Ben Lowsen
In December 2015, China’s People’s Liberation Army (PLA) established its Army, part of the sweeping military reforms President Xi Jinping has hinted since taking office but revealed only over the past several months. The chart below is my prediction of what this organization will look like.
An Army Establishing an Army?
The PLA encompasses the whole of China’s armed forces on land, sea, air, and beyond. It is now establishing a dedicated staff, called the “Army Leading Organ,” to field its ground force component. Of course the PLA has always had a ground force. It began as such, although the Chinese word for “Army” in PLA is perfectly appropriate for a joint force. The ground force offices were scattered throughout the PLA’s high command, most obviously within the former General Staff Department. These offices have now been moved to the Army staff, including the Army Aviation Department and the offices responsible for armor, artillery, engineering, and chemical defense (See: The PLA as Organization).
Adding an Army staff alongside its Navy, Air Force, and other headquarters brings the PLA into alignment with militaries worldwide. Note however that the Army and other staffs are not responsible for commanding forces, but rather for organizing, training, and equipping forces for employment within the five new joint Theater Commands, similar to the division of responsibilities between the U.S. service staffs and Unified Combatant Commands.
The Army Leading Organ’s task is thus to build the best possible ground force to deter or defeat threats to China’s interests. General Li Zuocheng, former commander of the Chengdu Military Region, is its commanding officer. But besides the offices mentioned above, what will his staff look like? There is little official information or outside commentary to answer that question, although an understanding of the bureaucratic structure can give us some idea.
Under the former system, each office or unit contained within it offices corresponding to – and with a requirement to report to – the PLA’s four top-level general departments: the General Staff, Political, Logistics, and Armaments Departments. Now that these have been reduced in scope and joined by 11 other independent departments (mostly taken from within the General Departments), it stands to reason that the Army and other subordinate units will wherever possible organize along these lines as well.

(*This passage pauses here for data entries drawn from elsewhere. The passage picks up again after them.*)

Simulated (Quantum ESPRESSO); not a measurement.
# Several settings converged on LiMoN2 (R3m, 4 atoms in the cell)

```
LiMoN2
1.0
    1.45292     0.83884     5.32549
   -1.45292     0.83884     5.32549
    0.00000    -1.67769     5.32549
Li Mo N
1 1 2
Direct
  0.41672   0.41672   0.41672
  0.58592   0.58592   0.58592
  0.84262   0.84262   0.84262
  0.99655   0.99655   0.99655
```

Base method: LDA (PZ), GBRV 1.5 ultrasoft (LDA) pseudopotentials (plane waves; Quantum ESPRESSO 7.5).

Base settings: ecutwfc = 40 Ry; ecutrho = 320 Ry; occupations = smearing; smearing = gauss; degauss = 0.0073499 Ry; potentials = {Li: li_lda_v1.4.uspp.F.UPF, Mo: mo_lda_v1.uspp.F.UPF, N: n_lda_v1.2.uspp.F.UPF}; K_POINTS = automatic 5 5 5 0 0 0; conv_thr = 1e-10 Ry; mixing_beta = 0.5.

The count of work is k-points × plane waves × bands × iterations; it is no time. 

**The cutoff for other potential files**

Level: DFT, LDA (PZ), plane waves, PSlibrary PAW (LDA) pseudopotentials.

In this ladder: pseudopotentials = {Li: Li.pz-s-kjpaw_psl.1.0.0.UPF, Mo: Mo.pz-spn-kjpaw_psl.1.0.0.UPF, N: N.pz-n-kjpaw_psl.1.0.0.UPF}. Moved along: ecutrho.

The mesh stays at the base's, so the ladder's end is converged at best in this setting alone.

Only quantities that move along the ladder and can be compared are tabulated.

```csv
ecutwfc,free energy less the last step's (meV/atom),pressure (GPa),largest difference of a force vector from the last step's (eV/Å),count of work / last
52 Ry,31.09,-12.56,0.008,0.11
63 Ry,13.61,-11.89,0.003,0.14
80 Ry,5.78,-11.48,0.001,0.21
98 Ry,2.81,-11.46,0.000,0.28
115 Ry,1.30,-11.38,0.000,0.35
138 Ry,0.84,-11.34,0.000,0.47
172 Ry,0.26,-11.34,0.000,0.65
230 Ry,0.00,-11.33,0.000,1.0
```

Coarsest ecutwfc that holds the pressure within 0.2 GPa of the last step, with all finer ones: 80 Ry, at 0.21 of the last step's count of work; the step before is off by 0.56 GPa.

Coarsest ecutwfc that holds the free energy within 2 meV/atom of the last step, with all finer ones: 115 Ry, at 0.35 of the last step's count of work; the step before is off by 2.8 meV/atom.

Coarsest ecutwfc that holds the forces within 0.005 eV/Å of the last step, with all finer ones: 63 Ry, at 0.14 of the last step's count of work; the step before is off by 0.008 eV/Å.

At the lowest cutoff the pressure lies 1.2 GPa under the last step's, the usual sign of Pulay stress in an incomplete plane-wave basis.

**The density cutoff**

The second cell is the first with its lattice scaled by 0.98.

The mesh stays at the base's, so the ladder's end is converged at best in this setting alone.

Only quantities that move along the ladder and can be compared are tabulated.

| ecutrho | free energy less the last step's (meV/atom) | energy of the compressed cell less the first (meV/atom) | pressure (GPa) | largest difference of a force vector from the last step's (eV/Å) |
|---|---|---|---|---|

Without the old general departments to report to, the newly independent areas (discipline inspection, training, militia mobilization, military law, science and technology, strategic planning, organizational reform, international cooperation, and auditing) will move to consolidate control of their areas, creating a number of important new players. Although several of these are unlikely to warrant a separate office on the Army staff, I believe that training, discipline inspection, military law, organizational reform, international cooperation, and auditing will. The PLA Army Leading Organ will thus more closely resemble the complexity of the U.S. Army Staff than the simplicity of the former PLA general departments.
Other Areas
Another notable factor is that the Army and other staffs are likely to have a higher-profile intelligence function combining both human and technical intelligence. These functions had separate offices in the old system but have been combined into the PLA’s new Strategic Support Force. This may ease the flow of intelligence, although barriers between the two branches will likely remain.
Finally, given that both the PLA Navy and Air Force have navigation offices, the Army is likely to want one too. Overall I expect the Army staff to function adequately, although I wouldn’t count on it creating a more cohesive joint force.